Investors remained sanguine on US corn sowing prospects
despite plantings proceeding at a far slower pace than expected, particularly
in the key Corn Belt states.
US growers had planted 6% of their corn as of Sunday, up 3
points week on week, but well below the average of 14% by now, US Department of
Agriculture data showed.
The figure was far lower than expectations of more than 9%
forecast by investors, and in area terms, the lag behind the average is
equivalent to more than 7m acres, nearly the size of Belgium.
And it and was most marked in Tennessee, where 19% of corn
was seeded - 25 points behind the average.
"Cool soil temperatures and rain again hampered corn and
cotton plantings," USDA scouts said.
'Waiting for soil temperatures
However, delays were also marked in Illinois, typically the
second-biggest corn producing state, where "corn planting progressed to 5% complete
but remained well behind the five year average of 22%", USDA scouts said.
In neighbouring Indiana - where plantings, at 1% completed
were 13 points behind the average – sowing had begun "in very limited
quantities, restricted mostly to southern districts", scouts said, adding that "most
farmers are still waiting for soil temperatures to improve".
Further north in Minnesota, another big corn growing state,
most farmers "are still waiting for suitable conditions to begin planting", with
sowings registered at zero, compared with the 9% usually completed by now.
And in Iowa, the top corn state, seedings were 2% complete,
9 points behind the average pace.
"Rain and cool temperatures early in the week continued to
slow fieldwork," scouts said.
Lesson from last year
Nonetheless, many commentators shrugged off the setback, with
Richard Feltes at Chicago broker RJ O'Brien noting that last year, when sowings
progress was even slower, at 4% completed nationally by now, the US harvest
ended up with a record corn harvest.
"Recall that the US corn yield last year of 158.8 bushels
per acre was achieved despite the majority of the corn crop being planted in
late May, and slightly below normal June-July and August precipitation," Mr
"The corn market won't get excited about the corn situation
unless delays persist beyond the Monday May 5 update," with some viewing May 1
as a key sowing deadline, after which yield potential falls, although other
commentators use mid-May.
In fact, corn sowings are expected to show rapid progress
for now, thanks to improved weather
"Weather forecasts suggest fair planting weather for the
next few days," CHS Hedging said, if noting that ", rains should move through
according to the 5-to-10 day weather forecast", helping corn already planted
but potentially slowing fieldwork.
At Singapore-based Phillip Futures, Vanessa Tan said that "should
US planting conditions remain favourable, planting progress could surge during
the next crop progress report".
Weather service MDA told investors to expect "only minor
delays to fieldwork and early corn planting" from showers yesterday and expected
The USDA report showed delays in sowings of other crops too,
including sugar beet, for which plantings, at 11% complete, were 18 points
behind the average, and rice at 32% finished rather than the typical 44%.
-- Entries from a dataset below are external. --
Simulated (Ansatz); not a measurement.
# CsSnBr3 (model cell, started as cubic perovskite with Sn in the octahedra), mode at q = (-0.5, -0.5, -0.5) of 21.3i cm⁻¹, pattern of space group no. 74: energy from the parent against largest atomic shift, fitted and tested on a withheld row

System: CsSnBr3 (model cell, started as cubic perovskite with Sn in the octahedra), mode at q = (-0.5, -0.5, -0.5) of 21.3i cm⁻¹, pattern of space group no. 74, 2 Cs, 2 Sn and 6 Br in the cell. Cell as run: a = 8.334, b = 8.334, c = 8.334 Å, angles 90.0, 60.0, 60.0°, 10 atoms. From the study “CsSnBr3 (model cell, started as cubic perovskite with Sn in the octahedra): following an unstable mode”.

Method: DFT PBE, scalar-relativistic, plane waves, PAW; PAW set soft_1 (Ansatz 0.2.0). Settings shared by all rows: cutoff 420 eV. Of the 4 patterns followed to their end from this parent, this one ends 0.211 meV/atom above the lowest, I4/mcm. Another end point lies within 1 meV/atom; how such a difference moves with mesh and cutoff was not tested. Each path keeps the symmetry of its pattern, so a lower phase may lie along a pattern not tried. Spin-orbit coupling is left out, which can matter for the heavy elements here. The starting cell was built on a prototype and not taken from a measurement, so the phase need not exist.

In oats, sowings were 20% complete, well behind the 55%
usually finished by now, and even last year's result of 41%.
On spring wheat too, plantings were well behind, at 10%
finished, compared with 19% usually.
In the main producing state of North Dakota, where only 1%
of spring wheat was in the ground, "fieldwork continued to be delayed with soil
temperatures still in the 30s and 40s Fahrenheit", USDA scouts said, if adding
that "reports indicated that, on average, producers intended to begin fieldwork
by April 29".
And for cotton, sowings, at 9% finished, were 3 points
behind the average, including in the top growing state of Texas, where "some
producers were waiting on more precipitation before making final planting
'Record breaking cold'
As for the important winter wheat condition rating, this
held at a meagre 34%, in terms of the proportion of the crop rated "good" or "excellent".
The national figure disguised some improvement in soft red
winter wheat-growing states, such as Illinois and Ohio, while seedlings in hard
red winter wheat-growing areas continued to deteriorate.
In Kansas, a hard red winter wheat state, and indeed the top
wheat grower overall, the proportion of crop rated good or excellent dropped 2
points to 24%, after early-week frosts.
In Oklahoma, which suffered "record breaking cold" for the
time of year, the proportion of winter wheat rated good or excellent dropped 3
points to 11%.
"Some winter wheat producing counties experienced below-freezing
temperatures for an extended period of time," USDA scouts said.
"The already-drought-stressed winter wheat and canola crops
were negatively impacted by the freeze."
Only 6% of Oklahoma canola was rated good or excellent.